Business dean appointed to Chamber of Commerce

Pictured Above: Sridhar Sundaram sees synergies between the goals of the university and the goals of the St. Petersburg Area Chamber of Commerce.

Courtesy of Sridhar Sundaram


By Sophie Ojdanic

The Tiedemann-Cotton dean of the Kate Tiedemann School of Business and Finance has been named chair of the Board of Governors at the St. Petersburg Area Chamber of Commerce.

Sridhar Sundaram, who has been at USF St. Petersburg since 2016, will serve in a one-year term in the chamber post.

He said he looks forward to the opportunities being chair will bring to the board and to the university.

“I thought this would be important for us as a college and as a university to be very involved in,” Sundaram said.
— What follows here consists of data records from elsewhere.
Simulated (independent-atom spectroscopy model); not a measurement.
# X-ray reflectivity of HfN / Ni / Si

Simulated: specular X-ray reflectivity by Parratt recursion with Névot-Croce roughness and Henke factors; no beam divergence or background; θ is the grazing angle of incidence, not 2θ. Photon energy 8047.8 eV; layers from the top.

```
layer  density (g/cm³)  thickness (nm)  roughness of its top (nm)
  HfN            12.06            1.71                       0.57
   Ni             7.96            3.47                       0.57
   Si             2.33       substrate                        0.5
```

Sundaram is the first chair of the chamber from outside the business community. He said his position at the university gives him a different perspective, although there are parallels between the university and the local business community.

As campus dean, “I run a business that has a $12  million dollar budget, and I have about 60 employees, and have about 1,300 customers with five or six different product lines because I have different majors and graduate programs,” Sundaram said. “So in many ways we function like a business.”

In an interview with USF’s  marketing and communications staff, Sundaram said, “It speaks volumes to what the campus has done with the chamber and other partners over the years to be given these responsibilities. It is a recognition of the role education partners can play in the community.”

The chair’s role, according to Sundaram, is to be the face of the chamber as well as its community liaison.

He said the role includes working “in coordination with the (chamber president), in helping with advocacy for the membership and supporting community efforts, but also looking at the chamber as an internal organization (and saying), ‘How can we continue to grow and evolve?’ ”

Before his appointment to the role, Sundaram served as chair of the chamber’s “grow smarter” initiative in 2019. According to the chamber’s website, the initiative “is an economic development strategy with a focus on equity.”

He said he hopes his position will benefit both the chamber and the university.

“There’s this huge synergy between what (the university is) doing as a part of our academic entrepreneurship program, and what the community is trying to accomplish also,” Sundaram said.